Jones, who worked at the museum less than a year, recalled that almost all of their entire team has turned over since negotiations began, leaving Jones as the second-most senior person in Visitor Services.

“To put it in perspective, we have been in negotiations nearly twice as long as I have worked at the museum,” Jones said.

Despite frustrations around collective bargaining, Jones said there is one thing that has changed for the better.

“The museum very quietly raised the minimum rate of pay for VSAs to $15 an hour – but only after our union exposed how one fifth of our bargaining unit was making less than that,” Jones said.

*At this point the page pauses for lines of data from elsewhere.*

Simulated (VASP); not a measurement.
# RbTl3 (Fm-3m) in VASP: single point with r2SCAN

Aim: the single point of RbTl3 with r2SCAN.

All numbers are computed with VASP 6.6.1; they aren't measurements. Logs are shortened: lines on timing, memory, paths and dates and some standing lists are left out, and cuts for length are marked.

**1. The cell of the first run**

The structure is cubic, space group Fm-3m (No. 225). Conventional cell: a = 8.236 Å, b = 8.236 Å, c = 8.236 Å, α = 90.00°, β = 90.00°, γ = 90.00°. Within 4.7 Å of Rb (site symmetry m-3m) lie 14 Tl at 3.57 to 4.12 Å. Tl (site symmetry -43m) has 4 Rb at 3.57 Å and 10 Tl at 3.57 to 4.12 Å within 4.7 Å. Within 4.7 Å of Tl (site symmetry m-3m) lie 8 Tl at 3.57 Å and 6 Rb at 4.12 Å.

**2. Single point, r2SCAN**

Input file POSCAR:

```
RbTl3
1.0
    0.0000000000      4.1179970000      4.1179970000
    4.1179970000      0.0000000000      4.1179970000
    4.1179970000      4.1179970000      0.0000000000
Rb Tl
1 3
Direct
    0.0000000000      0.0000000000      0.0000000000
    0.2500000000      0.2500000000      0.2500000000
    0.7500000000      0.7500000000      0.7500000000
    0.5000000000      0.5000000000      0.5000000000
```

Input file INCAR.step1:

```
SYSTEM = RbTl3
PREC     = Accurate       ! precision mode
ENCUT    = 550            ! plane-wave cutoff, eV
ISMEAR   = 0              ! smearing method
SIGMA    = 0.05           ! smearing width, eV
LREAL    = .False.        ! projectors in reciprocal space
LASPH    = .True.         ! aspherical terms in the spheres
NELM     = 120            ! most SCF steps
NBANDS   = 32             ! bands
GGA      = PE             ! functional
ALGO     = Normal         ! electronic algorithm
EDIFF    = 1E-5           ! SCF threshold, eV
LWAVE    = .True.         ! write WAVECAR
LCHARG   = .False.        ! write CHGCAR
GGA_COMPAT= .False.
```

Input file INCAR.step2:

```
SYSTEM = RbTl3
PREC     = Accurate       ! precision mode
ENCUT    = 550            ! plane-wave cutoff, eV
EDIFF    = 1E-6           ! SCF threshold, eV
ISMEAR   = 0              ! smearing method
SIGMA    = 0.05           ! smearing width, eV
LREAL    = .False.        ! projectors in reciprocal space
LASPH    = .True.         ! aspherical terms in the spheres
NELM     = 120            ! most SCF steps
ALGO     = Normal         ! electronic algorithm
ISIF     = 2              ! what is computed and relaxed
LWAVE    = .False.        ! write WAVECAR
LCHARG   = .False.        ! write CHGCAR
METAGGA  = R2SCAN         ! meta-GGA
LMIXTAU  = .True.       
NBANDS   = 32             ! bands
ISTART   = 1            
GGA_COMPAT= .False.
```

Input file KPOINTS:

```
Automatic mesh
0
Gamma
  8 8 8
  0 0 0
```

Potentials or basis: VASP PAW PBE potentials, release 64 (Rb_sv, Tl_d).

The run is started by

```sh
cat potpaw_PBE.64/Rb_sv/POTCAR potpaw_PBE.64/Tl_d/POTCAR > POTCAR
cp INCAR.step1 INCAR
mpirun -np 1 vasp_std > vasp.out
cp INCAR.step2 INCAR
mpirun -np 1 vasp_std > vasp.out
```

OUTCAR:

The rally for a fair contract also drew in local politicians who joined in criticizing the museum’s refusal to bargain in good faith. Pennsylvania state Sen. Nikil Saval, Sen. Sharif Street and state Rep. Madeleine Dean were among those in attendance.

In a rousing speech, Saval declared his support for the PMA Union and urged the museum to agree to a fair contract, saying “enough is enough.” Street, whose jurisdiction includes the PMA, pledged to hold the museum accountable by withholding any future financial assistance until workers received a fair contract.

Saval’s remarks were met with cheers and applause from rallygoers, who embarked on a march around the PMA after the rally. Signs reading “Protect art workers, not just art” and “Unionize every museum” attracted honks from passing cars while chants of “Fair contract now” could be heard throughout the vicinity of the museum.

“We won our union by sticking together,” said Rizzo. “And we’ll win a strong contract the same way.”